The New Zealand dollar leapt on Wednesday in response to the latest remarks from the RBNZ, which said that interest rates in New Zealand would not be lowered this year or next, wrong-footing investors who had adjusted FX positions to account for lower rates.

Posted Feb 13, 2019

“Talk about the market misreading the Reserve Bank,” Martin Rudings, an FX dealer at OMF, told Scoop on Wednesday after New Zealand’s central bank said it expected to “keep the OCR at this level through 2019 and 2020.”

In recent months, traders have increased bets on an interest rate cut by the RBNZ amid mounting evidence of a deteriorating domestic and global economy, and as Australia—New Zealand’s second largest trading partner—wrestles with destabilizing double-digit declines in house prices.

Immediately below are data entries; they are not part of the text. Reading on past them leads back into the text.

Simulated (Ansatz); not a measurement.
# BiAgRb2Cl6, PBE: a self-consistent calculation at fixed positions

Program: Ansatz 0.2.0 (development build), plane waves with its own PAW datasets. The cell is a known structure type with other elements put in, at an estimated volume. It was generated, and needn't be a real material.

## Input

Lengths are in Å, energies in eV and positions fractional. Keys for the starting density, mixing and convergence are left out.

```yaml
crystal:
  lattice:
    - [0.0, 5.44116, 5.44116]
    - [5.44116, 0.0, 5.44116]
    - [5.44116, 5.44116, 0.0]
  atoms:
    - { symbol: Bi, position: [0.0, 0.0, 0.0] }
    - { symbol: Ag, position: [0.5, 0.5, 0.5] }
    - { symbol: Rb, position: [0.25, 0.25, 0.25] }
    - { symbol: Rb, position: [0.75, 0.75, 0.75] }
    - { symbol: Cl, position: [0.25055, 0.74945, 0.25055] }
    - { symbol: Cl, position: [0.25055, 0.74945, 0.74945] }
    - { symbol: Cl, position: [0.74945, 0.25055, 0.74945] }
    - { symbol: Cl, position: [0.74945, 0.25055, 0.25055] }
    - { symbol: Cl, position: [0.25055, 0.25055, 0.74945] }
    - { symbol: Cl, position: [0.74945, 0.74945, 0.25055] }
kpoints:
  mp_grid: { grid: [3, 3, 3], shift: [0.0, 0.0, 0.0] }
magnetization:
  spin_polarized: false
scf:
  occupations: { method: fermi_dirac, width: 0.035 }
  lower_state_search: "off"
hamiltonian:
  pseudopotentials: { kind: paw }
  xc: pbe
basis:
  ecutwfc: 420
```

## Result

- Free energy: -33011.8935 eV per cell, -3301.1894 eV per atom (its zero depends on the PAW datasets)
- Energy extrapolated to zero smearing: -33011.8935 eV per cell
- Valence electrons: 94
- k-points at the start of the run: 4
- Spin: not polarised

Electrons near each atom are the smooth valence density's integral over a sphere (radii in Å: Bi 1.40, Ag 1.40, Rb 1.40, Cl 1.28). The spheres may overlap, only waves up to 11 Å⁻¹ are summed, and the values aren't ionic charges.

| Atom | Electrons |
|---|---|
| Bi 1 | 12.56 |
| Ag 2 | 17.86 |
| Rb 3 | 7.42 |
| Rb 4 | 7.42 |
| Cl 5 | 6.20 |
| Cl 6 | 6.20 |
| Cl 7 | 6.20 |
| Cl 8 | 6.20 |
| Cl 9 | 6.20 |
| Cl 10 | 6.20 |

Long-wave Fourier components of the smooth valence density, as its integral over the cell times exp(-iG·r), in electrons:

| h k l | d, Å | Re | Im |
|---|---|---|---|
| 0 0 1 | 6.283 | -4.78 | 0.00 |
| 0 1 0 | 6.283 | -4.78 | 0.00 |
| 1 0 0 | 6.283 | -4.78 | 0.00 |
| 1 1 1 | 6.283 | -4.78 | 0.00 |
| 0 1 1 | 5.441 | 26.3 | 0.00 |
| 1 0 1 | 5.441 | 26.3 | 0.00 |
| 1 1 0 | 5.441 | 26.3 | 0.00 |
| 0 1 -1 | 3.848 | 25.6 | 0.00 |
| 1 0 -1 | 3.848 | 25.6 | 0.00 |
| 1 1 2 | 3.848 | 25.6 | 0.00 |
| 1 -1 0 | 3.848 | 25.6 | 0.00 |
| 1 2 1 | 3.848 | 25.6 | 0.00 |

Immediately following the RBNZ’s statement, traders rushed into New Zealand dollars causing price spikes that made a mockery of last week’s remarks from Bank of America Merrill Lynch, who described the kiwi as “the most vulnerable G10 currency.”

At the end of Wednesday’s European session, the New Zealand dollar was worth a cent more against the US dollar than its pre-RBNZ level, at US$0.683.

As with the US dollar, so with the euro: the kiwi gained a euro cent on Wednesday, rising to within striking distance of a 9-week high, at €0.604.

Against the Australian dollar, the kiwi is on course to end the day buying A$0.962—what will be the highest closing exchange rate since January 3rd.

Radobank isn’t convinced, however. In a note to clients, the bank’s senior FX analyst, Jane Foley, predicted in the aftermath of the RBNZ a weaker New Zealand dollar.

“Our view that the US-China trade war will drag on in some form for a prolonged period, coupled with signs of a broader slowdown in global growth, in addition to a recent spate of softer-than-expected domestic data, tilts risks to the downside. We continue to favour selling [NZD] rallies and look for a move towards US$0.66 on a 3-month view,” Foley wrote.